# Does anyone have a derivation of the formula for the shortest distance to a line? (1 Viewer)

#### SB257426

##### Very Important User

View attachment 40165

I was doing a hunters hill high extension 2 trial and they asked to find the min value of |z|. Would I need to derive this formula or can i just use it in an exam?

#### SB257426

##### Very Important User

here is the formula...

##### done hsc yay
is this from point P to a line AB??? I thought we do that with projections?

#### SB257426

##### Very Important User
is this from point P to a line AB??? I thought we do that with projections?
yeah it is ....

i thought as well but they used that formula to find the min value of z

##### done hsc yay
yeah it is ....

i thought as well but they used that formula to find the min value of z
what is the context? send the question???

#### SB257426

##### Very Important User
yeah it is ....

i thought as well but they used that formula to find the min value of z
if u look at hunters hill ext 2 trial if its on here then have a look at 11 D)

#### synthesisFR

##### Well-Known Member
View attachment 40166

here is the formula...
iirc thats the formula for perpendicular distance. i forgot how to derive it or idk if we even did derive it, last time i did it was year ten.
usually for short dist i just do projections or dot product

#### Luukas.2

##### Well-Known Member
The perpendicular distance formula gives the shortest distance from a point $\bg_white P\left(x_0,\ \!y_0\right)$ to the line $\bg_white Ax + By + C = 0$, which is

$\bg_white d_{\perp} = \cfrac{\left|Ax_0 + By_0 + C\right|}{\sqrt{A^2 + B^2}}$

It was a part of the 2 unit syllabus until the change in 2020. Now the only way is to derive the formula before using it or use vectors / projections for MX1 and MX2 students.

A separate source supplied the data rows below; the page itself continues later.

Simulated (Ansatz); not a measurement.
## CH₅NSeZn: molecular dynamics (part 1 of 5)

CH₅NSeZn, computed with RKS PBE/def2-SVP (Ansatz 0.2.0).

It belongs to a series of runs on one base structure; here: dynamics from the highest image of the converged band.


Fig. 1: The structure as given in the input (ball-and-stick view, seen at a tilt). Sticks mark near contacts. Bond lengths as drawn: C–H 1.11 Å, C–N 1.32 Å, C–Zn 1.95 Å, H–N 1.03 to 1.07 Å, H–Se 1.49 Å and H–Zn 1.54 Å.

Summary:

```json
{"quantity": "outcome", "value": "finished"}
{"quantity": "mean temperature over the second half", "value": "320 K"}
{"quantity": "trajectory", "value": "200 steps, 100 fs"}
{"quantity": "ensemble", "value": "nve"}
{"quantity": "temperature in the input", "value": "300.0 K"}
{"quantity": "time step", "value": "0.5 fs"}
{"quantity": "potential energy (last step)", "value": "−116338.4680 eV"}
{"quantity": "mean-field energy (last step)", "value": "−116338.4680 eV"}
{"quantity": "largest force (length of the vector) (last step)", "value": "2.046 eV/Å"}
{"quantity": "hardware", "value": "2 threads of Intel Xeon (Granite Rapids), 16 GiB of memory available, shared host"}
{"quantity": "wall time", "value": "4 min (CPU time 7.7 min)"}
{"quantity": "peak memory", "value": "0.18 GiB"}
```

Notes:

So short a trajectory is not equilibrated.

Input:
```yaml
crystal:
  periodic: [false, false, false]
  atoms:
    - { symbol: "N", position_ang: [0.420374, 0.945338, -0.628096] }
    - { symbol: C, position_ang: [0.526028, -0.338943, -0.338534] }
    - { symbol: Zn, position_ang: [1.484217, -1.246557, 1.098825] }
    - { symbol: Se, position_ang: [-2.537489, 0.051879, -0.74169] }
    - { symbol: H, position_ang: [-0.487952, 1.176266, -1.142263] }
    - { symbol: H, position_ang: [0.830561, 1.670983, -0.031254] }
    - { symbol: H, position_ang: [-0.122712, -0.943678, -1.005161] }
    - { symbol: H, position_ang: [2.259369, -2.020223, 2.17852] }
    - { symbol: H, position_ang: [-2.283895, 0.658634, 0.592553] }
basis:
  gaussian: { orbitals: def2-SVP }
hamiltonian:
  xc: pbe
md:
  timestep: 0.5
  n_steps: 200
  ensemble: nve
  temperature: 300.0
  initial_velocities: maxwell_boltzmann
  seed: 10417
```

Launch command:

It can be derived as follows: Let X and Y be the points on the line such that PX and PY are parallel to the x- and y-axes, respectively. Let Q be the point on the line that is closest to P. The result follows by setting PQ = d (the perpendicular distance sought) and finding the area of triangle XPY in two different ways.

#### Luukas.2

##### Well-Known Member
Another derivation: Solving the equations of the circle $\bg_white (x - x_0)^2 + (y - y_0)^2 = r^2$ and the line $\bg_white Ax + By + C = 0$ simultaneously should yield a quadratic equation, which has only one solution if the line is a tangent to the circle. By setting the discriminant to zero, the result should follow by making the radius (which is also the perpendicular distance sought) the subject.